Travel and leisure

Cruises

Experience the Nile

Egypt - wallpainting

Only five hours from Gatwick, a Nile cruise offers today's tourist some welcome winter sunshine, the antiquities of ancient civilisations and the luxurious comforts of a modern cruise ship, writes Barbara Turner

Egypt is a land of contrasts, where centuries old traditional farming sits comfortably with modern agricultural techniques and arid landscapes border green fields.

Arriving at Luxor Airport just as the sun was setting, the evocative calls from the minarets introduced us to this mysterious land. Luxor town is a further example of extremes and was bustling with evening shoppers. As our coach negotiated its way through horse-drawn taxis and donkeys pulling carts laden with sugar cane, we peered down the side streets to see souks and bazaars selling pyramids of fruit, vegetables and spices.

egypt_Hatshepsut

A week's busy itinerary lay ahead of us during our cruise: the temple of Queen Hatshepsut, the site of Tutankhamen's tomb in the Valley of the Kings, the Temple of Edfu then on to the granite quarries in Aswan, where gigantic obelisks were carved before being taken down to Karnak. So after this whirlwind of visits, a trip to Kitchener's Island (or Gerizetan-Nabatat, the 'island of plants') offered a restful diversion.

For his work as Consul-General of Egypt, the island was presented to Lord Horatio Kitchener in the 1890s. With his love of gardening and beautiful flowers, Kitchener was to turn this plot of land in the middle of the Nile into a botanical paradise, importing many exotic plants from the Far East and India.

Egypt - Feluccas

However, it was the events on the journey which made the excursion so memorable. The Nile swarms with boats of all shapes and sizes, from the multistoried cruise ships to ferries and highly-decorated motorboats. But the most beautiful of these is the triangular-sailed felucca. No trip to Egypt would be complete without a ride in one of these traditional lateen-rigged boats. Used originally for carrying local products along the Nile, today's cargo is the tourist.

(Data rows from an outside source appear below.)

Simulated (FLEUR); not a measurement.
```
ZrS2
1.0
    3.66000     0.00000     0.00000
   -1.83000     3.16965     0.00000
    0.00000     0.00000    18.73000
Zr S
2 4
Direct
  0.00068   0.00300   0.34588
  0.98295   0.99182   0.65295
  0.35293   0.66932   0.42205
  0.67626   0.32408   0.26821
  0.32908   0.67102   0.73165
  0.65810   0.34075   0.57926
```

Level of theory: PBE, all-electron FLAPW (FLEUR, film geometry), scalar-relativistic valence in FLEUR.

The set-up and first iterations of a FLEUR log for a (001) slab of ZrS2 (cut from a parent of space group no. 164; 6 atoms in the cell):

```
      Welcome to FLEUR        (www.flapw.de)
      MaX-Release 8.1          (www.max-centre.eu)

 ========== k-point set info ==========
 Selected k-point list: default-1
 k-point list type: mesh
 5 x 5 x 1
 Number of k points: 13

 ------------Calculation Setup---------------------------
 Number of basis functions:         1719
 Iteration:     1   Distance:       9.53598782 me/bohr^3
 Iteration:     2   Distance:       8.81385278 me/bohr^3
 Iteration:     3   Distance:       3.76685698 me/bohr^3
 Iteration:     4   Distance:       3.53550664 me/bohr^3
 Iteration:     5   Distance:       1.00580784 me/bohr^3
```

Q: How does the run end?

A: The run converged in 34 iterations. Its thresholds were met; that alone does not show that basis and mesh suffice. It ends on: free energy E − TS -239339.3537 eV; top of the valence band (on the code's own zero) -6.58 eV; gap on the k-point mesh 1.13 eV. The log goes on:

For our particular trip there was only a light wind to fill the sails, so the crossing from the east bank was slow and peaceful. Our captain and crew were two tall, elegant Nubians who clambered sure, but barefooted about their work. Suddenly our forward motion ceased as we ran aground on a sand bank. Despite the crew's strenuous pushing with a pole we finally had to resort to a tow from a passing motor launch.

Egypt - Pharoahs

Meanwhile, from the Aswan side appeared the most intriguing sight – a boy aged nine or ten making steady progress, paddling towards us on an old blue door, his only paddles being squares of hardboard. With a captive audience he began to serenade us with Frere Jacques and an unusual version of Row, Row, Row the Boat… The felucca, once released from the sand bank, continued its journey but not before our young songster had collected a few Egyptian pounds and much applause for his efforts and business acumen.

Now free to explore the island we soon discovered myriad exotic plants such as poinsettias growing alongside cactus, avenues of palms, sycamore figs and cocoa nut trees which offered dappled shade to the many cats confined to the island.

Along the shore, white egrets, cranes and ducks foraged for food. Under the bougainvillaea by the cafeteria there were men, lost in the social habit of smoking their shisha, the single-stemmed water pipe like the hubbly-bubbly of the caterpillar in Alice in Wonderland.

Egypt - felucca

Down at the wharf our felucca was waiting to make the return trip. The crew – one on board, the other knee-deep in the Nile with his brilliant white galabaiya firmly hitched between his teeth – were using the pole to make an improvised handrail to help those less sure-footed among us walk up the shaky gang plank. The gentle breeze absent on the outward trip now filled the sails and we were all too soon back at base.

Refreshed by mint tea and hot towels we settled down to a full day and night's cruising back to Luxor where we would later visit the temples of Luxor and Karnak and they, of course, are another story…

This article was published on June 16, 2009.